McDonald's faces a class-action lawsuit accusing it of steering Black franchisees toward less-profitable locations.
The suit was filed last week in Illinois on behalf of plaintiffs including brothers James and Darrell Byrd, who allege the burger chain didn't give them the same support and opportunities that White franchisees receive. The brothers are being represented by the same law firm, The Ferraro Law Firm, that currently represents more than 50 Black former McDonald's franchise owners in a similar suit against McDonald's filed in August. There are currently 186 Black-owned-and-operated franchises in the U.S.
James Byrd was forced to sell eight of 10 locations due to underperformance, while Darrell's four locations have been cut down to two, the lawsuit states. These former franchisees "are not bad businesspeople as McDonald's has led them to believe," their lawyers argue in the complaint.

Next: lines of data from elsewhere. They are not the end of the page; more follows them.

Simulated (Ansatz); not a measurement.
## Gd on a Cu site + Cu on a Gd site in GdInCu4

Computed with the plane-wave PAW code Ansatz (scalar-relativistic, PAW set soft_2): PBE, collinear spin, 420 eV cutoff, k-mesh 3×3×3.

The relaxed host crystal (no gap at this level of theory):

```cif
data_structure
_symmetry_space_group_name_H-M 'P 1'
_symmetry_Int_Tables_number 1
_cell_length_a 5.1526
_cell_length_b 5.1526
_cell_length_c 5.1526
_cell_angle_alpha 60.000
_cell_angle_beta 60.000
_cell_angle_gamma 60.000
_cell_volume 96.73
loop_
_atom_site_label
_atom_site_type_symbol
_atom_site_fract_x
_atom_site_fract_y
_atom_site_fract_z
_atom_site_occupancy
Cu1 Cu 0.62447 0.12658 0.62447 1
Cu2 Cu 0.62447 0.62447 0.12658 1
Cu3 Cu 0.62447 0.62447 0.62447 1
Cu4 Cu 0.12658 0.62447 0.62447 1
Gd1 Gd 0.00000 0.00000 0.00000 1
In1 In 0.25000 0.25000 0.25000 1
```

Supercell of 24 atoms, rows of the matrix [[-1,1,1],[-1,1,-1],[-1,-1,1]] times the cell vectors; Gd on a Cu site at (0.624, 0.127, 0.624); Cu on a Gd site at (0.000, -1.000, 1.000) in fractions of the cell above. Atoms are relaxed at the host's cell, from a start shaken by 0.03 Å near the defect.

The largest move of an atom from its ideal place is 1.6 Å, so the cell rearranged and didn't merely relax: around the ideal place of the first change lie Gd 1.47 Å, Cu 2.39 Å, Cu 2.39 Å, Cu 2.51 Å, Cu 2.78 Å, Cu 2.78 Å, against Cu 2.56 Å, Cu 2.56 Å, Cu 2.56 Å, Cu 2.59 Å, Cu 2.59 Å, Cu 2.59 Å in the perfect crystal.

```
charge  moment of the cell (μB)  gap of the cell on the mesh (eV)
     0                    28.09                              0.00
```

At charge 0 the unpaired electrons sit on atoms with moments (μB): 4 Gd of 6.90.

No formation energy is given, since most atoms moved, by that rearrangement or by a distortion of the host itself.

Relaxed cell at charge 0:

Rather, "They are victims of McDonald's targeted discrimination against Black franchisees, which McDonald's covered up during years of parity deals and false promises," the suit alleges. The plaintiffs are seeking as much as $5 million per store in damages — the same amount as in the August lawsuit — claiming they were sent on "a financial suicide mission."
McDonald's is taking the allegations seriously and has a business interest in making sure all locations are profitable, the fast-food giant said in a statement Monday to CBS MoneyWatch. The company also said it has helped the Byrd brothers even as their locations struggled.
"McDonald's has invested significantly in each of their respective businesses after they ran into business difficulties caused by mismanagement of their organizations," McDonald's said, alluding to the Byrds. "We will defend against this lawsuit while we move forward with our priorities to foster equitable opportunity for franchisees, suppliers and employees."
According to the suit, McDonald's steered Black franchisees to locations in inner-city neighborhoods with low sales and high security and insurance costs. Once Black franchisees owned a store, they were required to rebuild or buy new equipment immediately, at their own expense, while White franchisees were not, the complaint says.
In response to the lawsuit filed by the 52 Black former franchisees in August, McDonald's said it "categorically" denied the allegations, in a statement to CBS News last month. "We are confident that the facts will show how committed we are to the diversity and equal opportunity of the McDonald's System, including across our franchisees, suppliers and employees," the statement said.
McDonald's legal team filed a motion last month to have the case dismissed, calling the plantiffs' argument "self-serving" and "illogical."
McDonald's has a troubled history with Black franchisees. In 1969, activists boycotted four McDonald's in Cleveland until the company sold them to Black owners. In 1983, a Black franchise owner from Los Angeles sued the company for discrimination. McDonald's eventually paid him $4.5 million.
In 1996, McDonald's leadership acknowledged Black franchisees weren't achieving parity with their White counterparts and resolved to make changes, but charges of discrimination have since continued.
Two Black McDonald's executives sued the company in January, claiming it shifted advertising away from Black customers, graded Black-owned stores more harshly than White-owned ones and implemented business plans that had a discriminatory impact on Black franchisees.
McDonald's disputed these allegations, noting that 45% of its corporate officers and all of its field vice presidents are people of color.